Schmidt called the death penalty in Oregon “a failed policy” and called it racially biased, expensive and ineffective at deterring crime.
“I’ve always felt uncomfortable with the death penalty, but I never had to make the decision myself,” he told The Oregonian/OregonLive. “When I was contemplating running for district attorney, I knew I’d have to make a decision on it.”
He said Oregon hasn’t executed anyone in 22 years and has had a moratorium on the death penalty since 2011. Earlier this year, Gov. Kate Brown signed a bill narrowing the types of crimes for which someone could be sentenced to the death penalty. Still, Schmidt said, keeping the policy around is still costly.

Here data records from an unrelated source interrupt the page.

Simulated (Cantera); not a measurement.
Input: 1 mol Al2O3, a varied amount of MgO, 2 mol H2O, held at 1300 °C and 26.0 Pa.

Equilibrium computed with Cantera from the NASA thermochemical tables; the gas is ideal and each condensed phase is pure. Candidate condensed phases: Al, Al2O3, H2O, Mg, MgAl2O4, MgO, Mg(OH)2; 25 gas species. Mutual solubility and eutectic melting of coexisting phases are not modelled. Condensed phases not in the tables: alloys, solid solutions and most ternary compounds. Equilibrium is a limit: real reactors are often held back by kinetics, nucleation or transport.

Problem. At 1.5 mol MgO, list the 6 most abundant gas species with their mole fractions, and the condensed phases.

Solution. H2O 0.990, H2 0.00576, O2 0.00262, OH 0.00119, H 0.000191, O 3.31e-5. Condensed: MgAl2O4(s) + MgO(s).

“When the death penalty is on the table, the number of motions filed by the state and by the defense is way higher than cases where it’s not on the table,” he said. “The estimates I’ve seen with aggravated murder cases with the death penalty average $800,000 to $1 million — and that doesn’t even take into consideration if the person’s sentenced.”
Schmidt is currently the executive director of the Oregon Criminal Justice Commission, which coordinates millions of state dollars in “justice reinvestment” programs across Oregon. The programs aim to connect offenders with housing, mental health treatment and drug treatment, trying to reduce recidivism. A former prosecutor with Multnomah County, Schmidt said he left the district attorney’s office in early 2013 to take another job.
Schmidt is one of three people so far to publicly express interest in the position. The election is in May 2020.
Current district attorney Rod Underhill, who has been in the position for 6 1/2 years, announced in June that he would not seek a third term. Underhill has spent his entire career, a span of more than 30 years, as a Multnomah County prosecutor.